Log Service provides powerful alerting and analysis capabilities that help you quickly analyze and locate the subdimensions of abnormal metrics. When a time series metric is abnormal, you can use the root cause analysis function to quickly analyze the dimension attributes that result in the abnormal metric. For example, when your page view drops at a specified time, you can use the root cause analysis function to analyze the abnormal dimensions such as the province or city, carrier, and channel. This reduces the time and cost for problem analysis.
select rca_kpi_search(varchar_array, name_array, real, forecast, level)

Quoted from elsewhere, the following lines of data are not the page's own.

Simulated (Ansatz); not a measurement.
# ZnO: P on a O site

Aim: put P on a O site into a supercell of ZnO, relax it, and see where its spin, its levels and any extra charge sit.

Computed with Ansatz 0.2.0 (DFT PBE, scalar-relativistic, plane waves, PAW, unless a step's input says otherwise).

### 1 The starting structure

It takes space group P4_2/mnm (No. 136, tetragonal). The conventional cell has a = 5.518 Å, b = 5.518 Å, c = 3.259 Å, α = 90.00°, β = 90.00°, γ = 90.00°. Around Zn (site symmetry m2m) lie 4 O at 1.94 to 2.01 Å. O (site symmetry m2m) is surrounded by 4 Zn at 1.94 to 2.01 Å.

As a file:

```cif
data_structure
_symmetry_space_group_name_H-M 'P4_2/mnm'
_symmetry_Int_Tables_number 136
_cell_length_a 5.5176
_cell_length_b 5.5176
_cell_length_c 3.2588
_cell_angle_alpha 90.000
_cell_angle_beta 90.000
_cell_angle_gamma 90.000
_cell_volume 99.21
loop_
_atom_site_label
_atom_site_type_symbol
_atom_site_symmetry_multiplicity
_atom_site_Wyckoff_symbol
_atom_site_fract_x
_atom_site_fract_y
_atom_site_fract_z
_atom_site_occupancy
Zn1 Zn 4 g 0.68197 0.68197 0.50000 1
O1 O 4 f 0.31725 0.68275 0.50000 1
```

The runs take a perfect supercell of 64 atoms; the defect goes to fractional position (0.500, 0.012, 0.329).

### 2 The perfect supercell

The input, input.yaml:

|varchar_array||The dimensions.||Array, for example, array[col1, col2, col3].|
|name_array||The dimension attributes.||Array, for example, array['col1', 'col2', 'col3'].|
|real||The actual value of each dimension specified by the varchar_array parameter.||Double type. Valid values: all real numbers.|
|forecast||The predicted value of each dimension specified by the varchar_array parameter.||Double type. Valid values: all real numbers.|
|level||The number of dimensions corresponding to the output root cause sets. A value of 0 indicates that all root cause sets that are found are returned.||Long type. Valid values: [0, number of analyzed dimensions]. The number of analyzed dimensions is the number of elements in the array specified by the varchar_array parameter.|
- The statement for query and analysis is as follows:
Use a subquery to obtain the actual value and predicted value of each fine-grained attribute, and then call the rca_kpi_search function to analyze the root cause of the exception.
* not Status:200 | select rca_kpi_search( array[ ProjectName, LogStore, UserAgent, Method ], array[ 'ProjectName', 'LogStore', 'UserAgent', 'Method' ], real, forecast, 1) from ( select ProjectName, LogStore, UserAgent, Method, sum(case when time < 1552436040 then real else 0 end) * 1.0 / sum(case when time < 1552436040 then 1 else 0 end) as forecast, sum(case when time >=1552436040 then real else 0 end) *1.0 / sum(case when time >= 1552436040 then 1 else 0 end) as real from ( select __time__ - __time__ % 60 as time, ProjectName, LogStore, UserAgent, Method, COUNT(*) as real from log GROUP by time, ProjectName, LogStore, UserAgent, Method ) GROUP BY ProjectName, LogStore, UserAgent, Method limit 100000000)
- The following figure shows the output result.
|rcSets||The root cause sets. Each value is an array.|
|rcItems||The root cause set.|
|kpi||The KPI in the root cause set. attr indicates a dimension, and val indicates an attribute in the dimension.|
|nleaf||The number of leaves that the current KPI covers in the raw data. Each leaf is a log for the finest-grained attributes.|
|change||The ratio of changes in the leaves covered by the current KPI to the total changes at the same time point.|
|score||The abnormality score of the current KPI. Valid values: [0, 1].|